ST. PETERSBURG -- With the Padres coming to town Friday night, Rays manager Joe Maddon will be able to catch up with Padres manager and old friend Bud Black, a.k.a. "Pepe" to Maddon.
Maddon and Black were coaches on the Angels team that won the 2002 World Series.
"Pepe's great," Maddon said. "We had such a wonderful time in Anaheim, he's outstanding. He does a great job with the Padres. And he's a very good pitching coach."
Since both are now managers there is one dream scenario that floats around in each of their minds.
"The thing he and I talk about is that one moment when we have a Pad-Rays World Series," Maddon said. "That's P-A-D, hyphen R-A-Y-S. And that would be kind of fun. Wonderful guy and he's got a great sense of humor."
Wright, Ramos managed to save Rays' lead
ST. PETERSBURG -- In Wednesday night's 10-4 win over the Blue Jays, the Rays built a big lead and managed to keep it, using only two relievers in the process.
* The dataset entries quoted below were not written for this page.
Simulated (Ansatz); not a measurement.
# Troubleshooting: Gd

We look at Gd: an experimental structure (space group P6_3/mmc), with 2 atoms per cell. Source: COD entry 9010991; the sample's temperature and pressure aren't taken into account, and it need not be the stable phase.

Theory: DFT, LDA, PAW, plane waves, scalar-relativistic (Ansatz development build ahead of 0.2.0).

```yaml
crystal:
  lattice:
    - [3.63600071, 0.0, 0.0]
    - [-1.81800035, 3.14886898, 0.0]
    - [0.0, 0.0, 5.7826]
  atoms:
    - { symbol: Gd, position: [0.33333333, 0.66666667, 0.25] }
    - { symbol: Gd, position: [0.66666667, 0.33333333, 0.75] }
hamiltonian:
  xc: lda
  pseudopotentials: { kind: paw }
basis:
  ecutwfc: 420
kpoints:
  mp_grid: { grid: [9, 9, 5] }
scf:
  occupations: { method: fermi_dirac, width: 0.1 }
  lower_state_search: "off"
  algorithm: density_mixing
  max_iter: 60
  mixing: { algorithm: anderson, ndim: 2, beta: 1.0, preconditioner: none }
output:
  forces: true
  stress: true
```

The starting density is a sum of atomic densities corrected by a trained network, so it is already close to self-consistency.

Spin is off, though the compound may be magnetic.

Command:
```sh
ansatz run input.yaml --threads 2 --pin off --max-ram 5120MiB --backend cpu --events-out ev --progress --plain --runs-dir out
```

The Rays have lost a Major League-high 13 games in which they surrendered a lead, which translates to them giving up the lead in 72 percent of their losses -- the highest percentage in the Major Leagues.
Thus the work of Jamey Wright, who took over for starter Matt Moore to begin the sixth inning on Wednesday, and that of Cesar Ramos, who pitched the final 2 1/3 innings, was something just short of heroic. Particularly given the fact the bullpen has been out of sorts in how it lines up for certain situations based on how different relievers have been used lately.
"We were chasing it," Rays manager Joe Maddon said. "They gave some form back to the bullpen. ... Jamey was great, he's been really good. And Cesar's been throwing some strikes now -- and good strikes. Getting ground balls, and he's looking confident and it's kind of fun to watch.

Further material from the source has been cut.